I’ve been reading an old Catholic novel that’s set sometime in the mid-1800’s in a small mill town in England. It’s called Won by Conviction, by Fr. Denis O’Shea. It’s an interesting book, and includes a lot of slice of parish life details.
Anyway, at one point, an Irish Catholic character is dying, so the priest comes to the house to give Extreme Unction (aka Anointing of the Sick). Apparently, it was also called “the Sacrament of the Sick” back then, so our name isn’t so far off.
The priest asks ahead of time for a table with a white tablecloth to be set up with two blessed candles on it and a little glass of water for the priest to clean his hands from the oil of the sick. The priest offers to bring the blessed candles; but the woman of the house already has two, because she got them blessed at Candlemas. (And that’s part of why we should get candles blessed then.) The priest doesn’t ask for lemon slices to clean off the oil, because it’s factoryworkers in England before modern shipping.
However, the other thing that the woman of the house does, without being asked, is to clean the whole house in order to welcome Jesus’ coming in the Blessed Sacrament (because the dying person will receive Communion as his Viaticum). This includes cleaning the doorsteps over which the Blessed Sacrament will come in, and even whitening the steps with chalk. (This definitely sounds Irish.)
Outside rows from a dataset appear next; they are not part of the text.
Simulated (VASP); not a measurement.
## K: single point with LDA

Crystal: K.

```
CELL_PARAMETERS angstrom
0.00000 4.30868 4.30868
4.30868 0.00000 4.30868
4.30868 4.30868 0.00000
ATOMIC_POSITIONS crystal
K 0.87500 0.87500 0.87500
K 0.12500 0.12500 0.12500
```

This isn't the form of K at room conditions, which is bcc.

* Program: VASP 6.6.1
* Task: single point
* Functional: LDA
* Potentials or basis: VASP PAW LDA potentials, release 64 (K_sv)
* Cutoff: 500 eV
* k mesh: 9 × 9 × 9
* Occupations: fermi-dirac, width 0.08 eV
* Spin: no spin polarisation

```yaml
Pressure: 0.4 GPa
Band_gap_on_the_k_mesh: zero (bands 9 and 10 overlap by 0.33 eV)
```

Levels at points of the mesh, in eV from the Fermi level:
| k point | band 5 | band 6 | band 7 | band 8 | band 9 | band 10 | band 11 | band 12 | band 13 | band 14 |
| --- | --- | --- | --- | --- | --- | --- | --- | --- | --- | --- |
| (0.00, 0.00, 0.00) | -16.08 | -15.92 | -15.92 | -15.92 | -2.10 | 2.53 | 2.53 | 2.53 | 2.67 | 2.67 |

The priest carries the pyx with his eyes lowered and all his attention on Jesus. (And that’s the way that laypeople bringing Communion to the sick are also supposed to act, btw.) The people in the house do not greet Father; they greet Jesus by falling on their knees, as one does at any kind of Eucharistic procession. Since the dying person will be making his Confession, the family then wait outside the sickroom, far enough away to give privacy, until Father gives them the word to come in. Then they watch the dying person receive Communion and the Anointing of the Sick and the Apostolic Pardon (which it turns out was also called “the Last Blessing” or “the Blessing of the Pope”).
There are some really, really beautiful prayers involved in the old Anointing of the Sick.
Here’s the Viaticum preparation prayer in the book:
O my God,
I believe in Thee,
I hope in Thee,
I adore Thee,
Here present in the Blessed Sacrament.
Come to me, O my God.
Stay with me,
Help me do Thy holy will.
Here’s the prayer before the Anointing, which anoints all the senses:
May God forgive me the sins I have committed
by my eyes,
by my ears,
by my tongue,
and by my hands.
Here’s the prayer before the Apostolic Blessing that’s in the book:
Jesus, help me.
Jesus, have mercy on me.
I offer You my sickness for my sins.
I add it to Your own sufferings,
to those of Your Blessed Mother,
and of all the saints.
You’ll notice that these prayers are in English. Even though most of the Sacrament was prayed in Latin by the priest, the prayers done by the people were always done in the vernacular, just like wedding vows, baptismal promises, etc. The only exception were prayers that everybody learned by heart and already understood, like the Paternoster, Ave Maria, and Gloria Patri.